Operations
Monitoring

Monitoring

This guide covers the observability and monitoring stack for the eTeamups Platform (Zeswa Platform), including distributed tracing, health check endpoints, Docker health checks, and resource monitoring.

OpenTelemetry Integration

The platform uses OpenTelemetry (OTEL) to collect distributed traces and logs from all application services. The telemetry data is exported to a SigNoz backend for visualization and alerting.

How It Works

The instrumentation is initialized in instrumentation.ts at the root of the repository. When a service starts, the OpenTelemetry Node SDK is loaded and begins collecting:

Distributed traces – HTTP requests, database queries, and inter-service calls are automatically instrumented.
Logs – Winston log records are correlated with trace context and exported via OTLP.

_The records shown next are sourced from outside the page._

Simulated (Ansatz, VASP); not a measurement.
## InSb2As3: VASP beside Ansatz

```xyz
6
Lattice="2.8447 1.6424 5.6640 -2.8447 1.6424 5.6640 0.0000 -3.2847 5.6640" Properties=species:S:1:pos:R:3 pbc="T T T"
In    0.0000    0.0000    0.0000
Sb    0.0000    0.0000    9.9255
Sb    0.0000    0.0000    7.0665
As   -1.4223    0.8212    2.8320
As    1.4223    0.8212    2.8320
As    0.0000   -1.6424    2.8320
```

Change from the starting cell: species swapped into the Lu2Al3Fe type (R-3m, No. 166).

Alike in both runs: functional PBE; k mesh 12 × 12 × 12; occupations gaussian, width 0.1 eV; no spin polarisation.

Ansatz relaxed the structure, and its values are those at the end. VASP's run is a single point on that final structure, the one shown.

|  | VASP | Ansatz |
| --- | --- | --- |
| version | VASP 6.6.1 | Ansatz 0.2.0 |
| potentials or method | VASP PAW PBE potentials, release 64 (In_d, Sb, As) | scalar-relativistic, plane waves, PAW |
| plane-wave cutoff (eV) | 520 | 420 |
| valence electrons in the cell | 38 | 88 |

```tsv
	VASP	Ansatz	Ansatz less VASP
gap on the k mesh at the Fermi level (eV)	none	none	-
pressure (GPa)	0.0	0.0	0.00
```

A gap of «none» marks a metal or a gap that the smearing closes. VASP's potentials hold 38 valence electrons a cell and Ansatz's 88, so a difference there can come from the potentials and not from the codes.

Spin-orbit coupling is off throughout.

The SDK configures the following exporters:

Exporter	Protocol	Endpoint Environment Variable
Trace exporter	OTLP/HTTP	`OTEL_EXPORTER_OTLP_ENDPOINT` (appends `/v1/traces`)
Log exporter	OTLP/HTTP	`OTEL_EXPORTER_OTLP_LOGS_ENDPOINT` (appends `/v1/logs`)

Each service identifies itself using the OTEL_SERVICE_NAME environment variable (defaults to zeswa-platform).

Auto-Instrumentation

The SDK uses @opentelemetry/auto-instrumentations-node which automatically instruments:

Express HTTP handlers
Outgoing HTTP/HTTPS requests
MongoDB driver calls
Redis client calls

File system instrumentation is disabled by default to reduce noise.

Winston Log Correlation

The WinstonInstrumentation from @opentelemetry/instrumentation-winston injects trace and span IDs into every Winston log record. This allows you to jump from a log entry in SigNoz directly to the associated trace.

Each log record is annotated with resource.service.name matching the value of OTEL_SERVICE_NAME.

Graceful Shutdown

The SDK listens for SIGTERM and flushes all pending telemetry data before the process exits. This ensures that traces and logs from the final requests are not lost during deployments or container restarts.

SigNoz Dashboards

SigNoz serves as the observability backend. It receives OTLP data and provides:

Trace Explorer – Search and filter distributed traces across all microservices.
Log Explorer – Query structured logs with full-text search and attribute filtering.
Service Map – Visualize dependencies between auth, profile, organisation, media, and message-queue services.
Dashboards – Build custom dashboards for latency percentiles, error rates, and throughput.

Recommended Dashboards

Create the following dashboards in SigNoz for production monitoring:

Service Overview – P50/P95/P99 latency, request rate, and error rate per service.
Database Performance – MongoDB query latency, connection pool usage, slow queries.
API Gateway – Request volume by endpoint (/auth, /profile, /organisation, /media), status code distribution.
Error Tracking – Error rate trends, top error messages grouped by service.

Health Check Endpoints

The platform exposes health check endpoints at multiple layers.

Application Health Checks

Every microservice registers two health endpoints in libs/server/src/Server.ts:

Endpoint	Response	Purpose
`GET /_ping`	`200` (empty body)	Private liveness probe. Returns only a status code with no server metadata.
`GET /health`	`200 {"status": "ok"}`	Container health probe. Used by Docker and load balancers.

Nginx Health Check

The Nginx reverse proxy exposes its own health endpoint on port 80:

GET /health -> 200 "healthy\n"

This endpoint is defined in the HTTP server block in nginx/conf.d/eteamups.conf and has access_log off to avoid polluting logs with probe requests.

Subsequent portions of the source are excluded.